Is there a way to avoid miscreants?

Alessandro Vesely vesely at tana.it
Sun Apr 5 17:29:45 UTC 2026


On Sun 05/Apr/2026 19:06:47 +0200 Grant Taylor wrote:
> On 4/4/26 6:50 AM, Alessandro Vesely wrote:
> 
>> yesterday I got 124,646 queries in ten minutes, between 1:50 and 2:00 AM UTC, 
>> from 4,287 different IPs.  The top IP was 
>> 2001:19f0:5401:2e01:5400:3ff:fed1:9863 with 47,304 queries for 5,261 
>> subdomains, e.g. serverselect.tana.it,  nu.tana.it,  ll.tana.it, 
>> ghsms.tana.it,  dragoner.tana.it,  cinemathe.tana.it,  bluefire.tana.it, 
>> umk.tana.it,  tyche.tana.it,  tsvb.tana.it.
>
> I'm not sure how to filter for sub-domains.
>
> In the distant past I've  used iptables' L7 filtering capability to filter  out 
> queries for a fixed domain name.  In short, I constructed the hexadecimal 
> sequence at a position to look for and dropped the packet.
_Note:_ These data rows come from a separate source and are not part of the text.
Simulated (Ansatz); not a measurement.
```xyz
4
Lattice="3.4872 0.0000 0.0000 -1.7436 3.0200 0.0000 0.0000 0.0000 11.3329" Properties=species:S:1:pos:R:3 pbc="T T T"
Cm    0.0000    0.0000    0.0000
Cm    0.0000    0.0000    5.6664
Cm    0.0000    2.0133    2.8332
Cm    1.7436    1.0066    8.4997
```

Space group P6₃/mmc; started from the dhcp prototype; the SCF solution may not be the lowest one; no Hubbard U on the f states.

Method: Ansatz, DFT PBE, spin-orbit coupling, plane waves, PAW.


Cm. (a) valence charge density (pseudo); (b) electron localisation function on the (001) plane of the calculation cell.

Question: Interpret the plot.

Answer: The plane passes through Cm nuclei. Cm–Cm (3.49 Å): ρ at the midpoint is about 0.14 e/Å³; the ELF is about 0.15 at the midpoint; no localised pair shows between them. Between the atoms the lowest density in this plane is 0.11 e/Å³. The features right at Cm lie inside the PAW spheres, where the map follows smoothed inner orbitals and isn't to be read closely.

I don't think it's worth to bring up the kernel when named can do it.  Now I've 
rate limited nxdomains-per-second to 2.  (Perhaps I should've set 1.)


>> When I designed the firewall, I didn't bother monitoring UDP connections to 
>> port 53.  It seemed to me like named could take care of itself. However, I 
>> didn't configure any intrusion prevention features either. Are there any I 
>> should enable?
>
> response rate limiting (see Nick's reply).
>
> I'm surprised that the queries came from so many different (likely spoofed) 
> IPs.  It seems like if it was a reflected attack (to likely spoofed IPs) there 
> wouldn't be that many sources.  Was there any commonality to the source IPs? 
> Aggregate network?  ASN?


They taste like DoS attacks, only they're too weak to be effective.  I'd guess 
something like keeping fit for it.  I usually get swarms of connections to 443, 
without querying anything, from bunch of hosts of the same ISP, and cannot find 
any other explanation for this activity.